Note--Fault Tolerance

Types of issues that can cause an RPC to fail

Unreliable networks

Network errors can be transient or persistent. Transient errors disappear upon retrying the same network request and are usually caused by a spike in network traffic. Persistent errors require external intervention to be resolved. For instance, incorrect DNS configurations can cause a microservice or even an entire cluster to be unreachable.

Application-level bugs

Bugs are an inevitable part of software development, even the best testing suites and CI pipelines can't prevent them from disrupting RPCs. When using distributed deployments, bugs may only affect a subset of a microservice's replicas. Retrying the request with a different replica can solve the problem. If the bug has affected all replicas, the RPC will fail without external intervention. Systems should be designed to continue normal operations despite bugs.

Database-level errors

Issues can arise if a microservice is dependent on a database. For example, if the connection fails or if the database server is down or under heavy load, the microservice may return an empty response or an exception. It is important for the client to detect these errors and respond accordingly to avoid problems.

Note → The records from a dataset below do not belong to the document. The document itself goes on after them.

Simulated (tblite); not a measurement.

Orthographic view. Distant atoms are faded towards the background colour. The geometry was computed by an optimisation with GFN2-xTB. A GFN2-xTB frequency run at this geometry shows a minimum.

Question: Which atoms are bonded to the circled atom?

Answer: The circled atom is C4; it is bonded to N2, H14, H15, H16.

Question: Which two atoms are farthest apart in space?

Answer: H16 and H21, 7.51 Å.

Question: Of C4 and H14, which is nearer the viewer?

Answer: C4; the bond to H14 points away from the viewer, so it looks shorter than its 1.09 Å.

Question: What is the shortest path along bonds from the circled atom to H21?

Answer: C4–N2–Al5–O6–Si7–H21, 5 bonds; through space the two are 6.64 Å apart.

Strategies to handle RPC failures

Retrying a failed RPC

exponential backoff algorithm.

Rerouting traffic from a faulty microservice to a healthy one

When the load balancer detects an unresponsive replica, it can redirect traffic going to that replica to healthy ones.

Adding a fallback path to the RPC

Fallbacks use an alternative communication link to recover from persistent communication link errors. If none of the available microservice replicas can process an RPC, the result is fetched from another source. This service should be independent from the primary path. Degraded performance is preferred over unavailability. Fallbacks.

Ref

Building Fault Tolerance with RPC Fallbacks in DoorDash's Microservices

Failures are inevitable, so building fault tolerance through retries, replication, and fallbacks is critical to ensuring a positive user experience

https://doordash.engineering/2022/06/07/improving-fault-tolerance-with-rpc-fallbacks-in-doordashs-microservices/

Failure models

Failure models provide us a framework to reason about the impact of failures and possible ways to deal with them.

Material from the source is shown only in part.